I’m going to take the plunge and join the level of financial transparency that other personal finance blogs are willing to reveal. If Flexo at ConsumerismCommentary.com and Nev at NevBlog.com bare it all (and have for quite some time) – I think I can do it too. I’ll detail, to the cent, my spending this month along with my budgetary targets. I’ll also reveal a little bit about my liquid and retirement assets and what I’m doing with them so that you all can comment and critique my decisions.
For those of you who know me in real life, I would truly appreciate discretion regarding my finances – but please feel free to talk to me about it (just not with others). Thanks!
Monthly Spending Review:
I worked within the bounds of my budget once again, mostly because I was cognizant of my spending because of an impending first time home purchase, and was able to save quite a bit towards the down payment destined to make me very poor, very soon. The only category that missed budget limits was Other and that was because on a routine dental checkup and cleaning (free in my dental plan) the dentist discovered a cavity in my bottom right molar. My dental plan as a $50 deductible which contributed to the bulk of the Other spending.
You may be wondering how I under spend Recreation so well… that’s because I didn’t take any trips or go out much this month, again because of the impending home purchase. But I scored a great deal on a seven day cruise in mid-October earlier this year, which will end up costing around $1,500 for me and my girlfriend to see Bermuda. I’ve prepaid $500 and the remaining $1000 will hit me in July.
Assets and Liabilities:
Liquid Assets: $20,553.70 (+$1,519 / +7.98%, versus historic +9%)

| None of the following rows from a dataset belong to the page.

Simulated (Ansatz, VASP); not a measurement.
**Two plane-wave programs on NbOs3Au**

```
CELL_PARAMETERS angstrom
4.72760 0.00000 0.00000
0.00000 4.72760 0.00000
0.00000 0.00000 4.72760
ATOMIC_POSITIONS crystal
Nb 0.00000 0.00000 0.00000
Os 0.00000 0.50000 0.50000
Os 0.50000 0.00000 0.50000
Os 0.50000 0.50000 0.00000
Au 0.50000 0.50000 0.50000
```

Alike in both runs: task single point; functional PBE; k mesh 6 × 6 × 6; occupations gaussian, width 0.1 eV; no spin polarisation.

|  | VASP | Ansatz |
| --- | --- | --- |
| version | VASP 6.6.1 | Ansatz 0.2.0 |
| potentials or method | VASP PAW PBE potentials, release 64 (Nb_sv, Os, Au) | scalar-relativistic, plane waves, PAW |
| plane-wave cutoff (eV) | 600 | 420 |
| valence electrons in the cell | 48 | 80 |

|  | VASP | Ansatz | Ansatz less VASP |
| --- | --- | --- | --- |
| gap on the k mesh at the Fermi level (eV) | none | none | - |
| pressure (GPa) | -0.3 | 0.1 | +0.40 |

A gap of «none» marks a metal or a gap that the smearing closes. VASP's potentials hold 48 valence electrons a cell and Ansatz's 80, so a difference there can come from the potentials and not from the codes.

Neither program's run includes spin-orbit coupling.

Retirement Assets: $43,667.33 ( -$344.64 / -0.78%)
2003 Toyota Celica: $15,610 (KBB Private Party value)
Student Loans: $24,491.11
Revolving Credit Card Debt: $0.00
Right now all my liquid assets are in savings or checking accounts (only $300 in checking, the remainder socked away in savings) because I’ll need pseudo-instant access to it whenever a contract is accepted. A very high percentage of it sits in the 3.0% Emigrant Direct account (about $14k).
As for my 401k’s allocation, it’s almost all in stocks but split about 50-50 domestic and international. As it turns out, only my small cap domestic fund and equity index funds (equity is the one that most closely matches the S&P 500) have been the ones hurting – the international portfolios merely are treading water. It’s not time to panic, at my age I believe small cap and equity index funds are the way to go, plus there are only three funds with YTD in the black (Stable Value, U.S. Fixed Income, and my company fund). As you can tell by their names, they’re very boring. Also, if I contribute anything to my company stock fund – it can’t be reallocated.
I totally forgot to add in my student loans and my credit card debt (I payoff all credit cards within the grace period), but thanks to a blog reader’s reminder (Thanks!) I’ve updated this to include those values. I need to look into consolidating (into itself?) the Stafford before a possible rate hike.